Nokia Corp. (NYSE:NOK) has lost a tax appeal in India. The local tax commissioner rejected Nokia’s appeal against a charge that the company owes the Indian government the equivalent of $369 million in back taxes, triggering what’s likely to be a lengthy legal process.
The tax dispute is over payments made for software supplied by Nokia’s parent company for devices made in India. The Indian government has been cracking down on tax violations in an effort to raise tax revenue, which has fallen due to the country’s slumping economy. Vodafone Group PLC (NASDAQ:VOD) and Royal Dutch Shell (NYSE:RDSB) have also been targeted by the Indian government for unpaid taxes. Tax authorities believe that the payments made by Nokia count as taxable royalties.
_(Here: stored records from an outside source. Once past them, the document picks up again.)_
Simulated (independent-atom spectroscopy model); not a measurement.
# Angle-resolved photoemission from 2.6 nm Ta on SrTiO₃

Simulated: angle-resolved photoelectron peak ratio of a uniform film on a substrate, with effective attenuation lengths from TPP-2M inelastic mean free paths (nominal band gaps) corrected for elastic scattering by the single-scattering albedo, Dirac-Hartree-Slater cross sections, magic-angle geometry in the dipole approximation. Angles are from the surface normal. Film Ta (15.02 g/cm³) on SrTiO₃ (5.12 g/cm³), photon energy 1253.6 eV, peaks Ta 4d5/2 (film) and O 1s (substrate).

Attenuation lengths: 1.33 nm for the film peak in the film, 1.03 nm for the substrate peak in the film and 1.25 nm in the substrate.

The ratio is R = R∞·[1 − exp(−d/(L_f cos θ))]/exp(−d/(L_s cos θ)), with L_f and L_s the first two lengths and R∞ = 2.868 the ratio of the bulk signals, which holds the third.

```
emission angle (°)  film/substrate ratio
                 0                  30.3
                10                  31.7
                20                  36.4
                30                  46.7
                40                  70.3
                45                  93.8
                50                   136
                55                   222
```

Indian authorities raided Nokia’s factory located in Chennai back in January. In March, Indian officials gave the company a bill for taxes that hadn’t been paid since 2006. Now that the appeal has been rejected, a tax officer will provide Nokia with notice and will likely demand payment within 30 days.
Nokia has said that its examining its options in regards to the case, including the possibility of appealing the claim again. Nokia claims that it cooperates fully with Indian tax authorities and believes that the charges being filed against it are unwarranted.
Nokia also faces another, unrelated Indian tax investigation. In this dispute, tax officials are claiming that Nokia wrongfully claimed an exemption on software exports and so owes an additional $38 million to the Indian government in back taxes. There is a 12 percent service tax on software developed and used in India, but no tax on software that’s exported out of the country, a loophole designed to make India more competitive in the global software market. Tax officials claim that Nokia didn’t pay taxes on software that the company both produced and sold in India.
These legal hang-ups could hamper the Finnish Nokia’s efforts to make a comeback in the global handset market.